Turkish scientists produce lunar soil on earth
The success has led Turkey to become one of the 10 countries to produce lunar soil on earth after the U.S., Germany, Australia, China, India, Italy, Japan, Canada and South Korea.
“We have achieved similar soil samples like the ones on the moon,” Cengiz Toklu, the head of the science team, told Demirören News Agency on March 15.
According to the professor, the National Aeronautics and Space Administration (NASA) in the U.S. has brought around 400 kilos of lunar soil to earth with the space missions of Apollo and Luna. Also, the unmanned Chinese rovers traveling on the moon have collected about 1.7 kilos of soil samples.
“The [chemical] characteristics of the soil samples on the moon differ from the locations they were collected. A sample from a high altitude differs from the one taken from a hole [a crater],” he said. “While the other countries worked on specific soil samples, we created a formula covering all soil samples,” he added.
The professor highlighted that they named the “best sample they have achieved” similar to the ones collected during the Apollo mission as “TBG-1.”
“T” stands for Turkey and “B” for Beykent, the name of the Turkish university supporting the research.
Toklu expressed the steps they have taken amid the research one by one. “We had the chemical analysis of the original lunar soil samples,” he said, adding, “Then we started collecting samples from unspoiled areas at various volcanic sites across Turkey.”
The professor hinted that they had “some help from some mountaineers” in collecting those samples.
Finally, they started lab experiments with the mixture of collected samples.
“Despite the high costs of space works, we have achieved this with a low budget,” the professor underlined.
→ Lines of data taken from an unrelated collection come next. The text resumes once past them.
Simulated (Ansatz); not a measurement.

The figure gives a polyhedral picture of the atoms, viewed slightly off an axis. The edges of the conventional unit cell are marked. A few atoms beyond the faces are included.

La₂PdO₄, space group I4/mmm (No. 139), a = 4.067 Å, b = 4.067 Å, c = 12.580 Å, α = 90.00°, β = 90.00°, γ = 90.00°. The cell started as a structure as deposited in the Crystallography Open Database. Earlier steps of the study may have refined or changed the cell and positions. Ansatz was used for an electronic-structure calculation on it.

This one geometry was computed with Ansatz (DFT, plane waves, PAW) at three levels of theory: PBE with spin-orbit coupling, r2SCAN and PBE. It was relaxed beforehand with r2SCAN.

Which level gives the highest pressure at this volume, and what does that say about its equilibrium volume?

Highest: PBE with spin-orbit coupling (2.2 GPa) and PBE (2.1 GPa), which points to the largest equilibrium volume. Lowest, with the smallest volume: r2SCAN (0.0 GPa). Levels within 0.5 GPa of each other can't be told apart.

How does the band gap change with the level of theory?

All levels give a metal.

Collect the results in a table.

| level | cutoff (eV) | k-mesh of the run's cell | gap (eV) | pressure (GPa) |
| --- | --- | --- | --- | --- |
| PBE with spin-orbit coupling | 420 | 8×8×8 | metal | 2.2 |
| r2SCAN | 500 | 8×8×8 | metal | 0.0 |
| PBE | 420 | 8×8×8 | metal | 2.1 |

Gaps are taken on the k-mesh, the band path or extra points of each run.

When asked about the next step they will take, Toklu replied, “Now, we will deal with what we can do with the soil we have produced.”
“Producing tons of them, we will test how we will be able to use them on the moon.”
Turkey, which established its own space agency in 2018, announced its national space program in February 2021. The country aims to make a rough landing on the moon in 2023 and send an unmanned rover on the moon and an astronaut to the International Space Station by 2030.